Advertising videos provide information on various products to viewers through various media such as the Internet, airwaves, cables, and the like. Video advertisements provided through various media induce the interest of viewers and increase the purchasing power of products through empathy.
When designing a video, an advertising video designer creates video contents by focusing on the empathy of viewers. Whether or not viewers empathize with the video content such as video advertisements and the like, that is, judgment or evaluation of empathy or non-empathy, depends on individual subjective evaluation. For successful advertising video production, an objective and scientific approach or an evaluation method is required.
An objective and scientific approach or an evaluation method is required to produce an advertising video that is highly resonant to viewers.
Provided is a method of empathy evaluation by using physical elements of a video, which enables objective and scientific empathy evaluation by viewers on content emotion contained in an advertising video, and an apparatus for measuring the empathy.
Provided is a method of empathy evaluation with the physical elements of images in an advertisement video by extracting a region of interest in the video by using eye tracking data, and an apparatus for measuring the empathy.
Additional aspects will be set forth in part in the description which follows and, in part, will be apparent from the description, or may be learned by practice of the presented embodiments of the disclosure.
According to one or more embodiments, an empathy evaluation method using video physical elements includes
establishing a video database by collecting a plurality of video clips, and labeling each of the video clips for each emotion by subjective evaluation,
extracting a region of interest (ROI) video from each of the collected video clips as a video subject to machine learning,
extracting physical characteristics from the ROI video and storing the extracted physical characteristics as training data,
generating a model file including a weight trained through machine learning using the training data, and
judging empathy of a comparative image frame that is separately input, by applying a K-Nearest Neighbor technique using finding the 2 label(empathy/non-empathy) training vector that is calculated by the difference between the metric measurement of the image feature vector, with respect to comparative video data extracted from the comparative video.
According to one or more embodiments, in the empathy evaluation method using video characteristics, the extracting of the video subject to learning includes
presenting an advertising video to a viewer through a video display,
tracking a gaze of the viewer with respect to the video display by webcam camera, and
extracting a region of interest (ROI video of an ROI to which the gaze of the viewer directs with respect to the video display and storing images of frame by frame extracted from ROI video as subjects to machine learning having a certain size.
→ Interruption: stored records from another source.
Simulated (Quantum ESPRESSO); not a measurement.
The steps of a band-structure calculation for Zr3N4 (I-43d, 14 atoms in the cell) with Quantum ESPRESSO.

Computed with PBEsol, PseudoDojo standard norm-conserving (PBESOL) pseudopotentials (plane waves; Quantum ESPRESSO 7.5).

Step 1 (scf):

According to one or more embodiments, in the empathy evaluation method using image physical elements, in the extracting of the ROI video, coordinates (x, y) are extracted from the video display to which the gaze of the viewer directs, and
a certain size of an ROI region including the coordinates is selected and an ROI video corresponding to the region is continuously extracted from the advertising video.
According to one or more embodiments, in the empathy evaluation method using video characteristics, the model may be a k-NN (Nearest Neighbor) model.
According to one or more embodiments, in the empathy evaluation method using image physical elements,
the physical elements may include at least one of Gray, red, green, and blue (RGB), hue, saturation, and value (HSV), or light, a ratio of change from red to green, and a ratio of change from blue to yellow (LAB).
According to one or more embodiments, in the empathy evaluation method using image physical elements, in the preparing of the training data, sound physical elements may be extracted together with the physical characteristics of the ROI video.
According to one or more embodiments, the empathy evaluation method further includes
extracting sound physical elements together in the extracting of the physical characteristics of the ROI video,
generating a sound physical elements model file including a weight trained by using the extracted sound physical elements as training data, and
judging empathy of sound data that is separately input, by using extract spectrograms with a certain sampling rate using Mel-frequency cepstral coefficients (MFCC) the audio file of the video slip such as advertising.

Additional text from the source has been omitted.